Finding Fuzzable targets with static analysis and Binary Ninja

7 June, 2021 - Categories: vuln research, fuzzing, binary ninja

I enjoy following the cool advancements the security research community makes in fuzzing and dynamic analysis. This includes topics like faster dynamic instrumentation for closed-source binaries, and improving test case generation for structure-aware/grammar fuzzing against parsers and compilers.

However, while we have significantly improved the science of fuzzing, we should also look into other areas part of the fuzzing workflow that aren't about fuzzer implementation and heuristics, but rather how to assist them before and after dynamic analysis.

This blog post examines how we can improve and routinize the process of fuzzing target discovery, by building a solution, where, given an executable or library, will produce a ranked list of function symbols appealing for fuzzing. I'll be building this as a plugin for Binary Ninja, which provides a rich API for binary analysis and a well-rounded binary format loader.

Starting the Excavation

Let's discuss several metrics used to compute a fuzzability score for each function in a given binary view. In the end, scores will be ranked highest-first, and the final results for all is then delivered tabulated back to the user for further analysis. Our fuzzability calculation is going to be very simple: if a metric is detected within the specific function, we'll +1.

Metric #1: Function Identification

Metric #1 is simple: look at the function call itself and its parameters. A good target could be conveniently named to suggest that it takes raw input, with arguments that consume a raw buffer or a filename, and is the entry point for potentially vulnerable processing code.

For a function that does some type of parsing, this may involve incrementally scanning and error-checking a raw input, and then finalizing by generating some sort of structure with attributes to represent the parsed unit of code. For example:

xml_t* **parse**_xml_buffer(**char *buf**, size_t size)
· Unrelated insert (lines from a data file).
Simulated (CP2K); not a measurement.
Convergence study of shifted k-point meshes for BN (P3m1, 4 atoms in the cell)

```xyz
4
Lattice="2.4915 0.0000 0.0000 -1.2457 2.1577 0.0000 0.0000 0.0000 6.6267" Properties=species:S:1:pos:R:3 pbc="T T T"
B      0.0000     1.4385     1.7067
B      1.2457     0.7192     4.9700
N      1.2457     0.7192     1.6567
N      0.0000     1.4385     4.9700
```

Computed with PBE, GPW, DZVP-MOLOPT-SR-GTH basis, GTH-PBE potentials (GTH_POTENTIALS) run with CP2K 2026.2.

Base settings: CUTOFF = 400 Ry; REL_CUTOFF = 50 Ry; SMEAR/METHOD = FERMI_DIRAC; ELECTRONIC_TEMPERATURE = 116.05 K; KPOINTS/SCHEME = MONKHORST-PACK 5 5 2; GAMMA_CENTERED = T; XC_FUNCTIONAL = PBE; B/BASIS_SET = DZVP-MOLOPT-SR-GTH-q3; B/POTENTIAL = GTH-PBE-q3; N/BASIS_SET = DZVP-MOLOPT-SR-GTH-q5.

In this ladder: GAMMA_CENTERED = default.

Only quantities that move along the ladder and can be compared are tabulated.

So we'll start by implementing our plugin callback run_fuzzable, which iterates over all function symbols in the BinaryView, filter out relevant ones, and match on them further with patterns.

#!/usr/bin/env python
from binaryninja.enums import SymbolType

INTERESTING_PATTERNS = ["Parse", "Read", "Buf", "File", "Input", "String"]

def run_fuzzable(view):
    # parse out all functions
    funcs = view.functions

    # iterate over each function 
    for func in funcs:

        # attributes we care about
        name = func.name
        symbol = func.symbol.type
        args = func.parameter_vars

        # we don't care about imports like glibc/Win32
        if (symbol is SymbolType.ImportedFunctionSymbol) or (
            symbol is SymbolType.LibraryFunctionSymbol
        ):
            continue

        # we also don't care about calls that start with `_`
        if name.startswith("_"):
            continue

        # check for interesting name and args if not stripped
        is_stripped = "sub_" in name
        interesting_name = False
        if not self.stripped:
            interesting_name = any(
                [
                    pattern in self.name or pattern.lower() in name
                    for pattern in INTERESTING_PATTERNS
                ]
            )

        # analyze function arguments for fuzzable patterns
        interesting_args = False
        for arg in args:
            if arg.type == "char*":
                interesting_args = True
                break
            
        # ...

Based on our initial implementation, when doing interesting function identification, here are all the criteria one should preferably meet to be a viable candidate for fuzzing:

Should not be a imported function call referenced in the IAT or GOT that needs to be resolved dynamically.
Should not start with _, which is often used by dynamic instrumentation, profiling and unit-testing callbacks.
Preferably shouldn't be stripped.
If not stripped, should contain an interesting pattern within its symbol name that signal some type of raw input consumption behavior (ie. Parse, Read, Buf).
Within the function, some type of char* should be pushed onto the stack, either representing a pointer to an input buffer to read out of, or a filename to open and read out of.

Metric #2: Coverage Depth with Call Graphs

The next metric is coverage depth, which we'll measure by how many functions are called from a target. An important strategy a vulnerability researcher employs if fuzzing is to try maximizing coverage reached, as that would mean hitting high amounts of control-flow edges, since the probability of crashes to occur is linearly dependent on the implementation complexity. As such, one should try to find top-level API routines to fuzz that would invoke a lot of function callees, rather than individually testing lower-level subroutines.

Our technique for measuring coverage depth is going to be simply generating a call graph with the target function as the root. This type of graphical representation is different from a control-flow graph, which represents a disassembly of a program with a basic-block granularity, whereas a call graph only does so at a function routines. As you may know, a control-flow graph comprised of basic-blocks is much more concise for visualizing control-flow edges, as branches occur at instructions that denote conditional jumps (ie jmp, jne, je). A high-level call graph is sufficient for our case, as we only care about how many levels of function calls and therefore instructions we're going through for our coverage metric. Here's a side by side visualization of a control-flow graph vs callgraph for two different routines within the YARA core library:

cfg

callgraph

Plugin responsible for callgraph visualization is bncallgraph by @borzacchiello.

We'll do a depth-first search through the whole graph, incrementing a depth counter until we reach the leaves, which are is either a call with no callees, or an import. We make sure to cache the nodes already encountered, to ensure we're not re-visiting any if back edges were present. Since this is a depth-first search, a call stack is also used, which the current function callee is pushed and popped when visited. With this, we can also determine if the current symbol is recursive, if one of the callgraph nodes we reach has a back edge to the original root node.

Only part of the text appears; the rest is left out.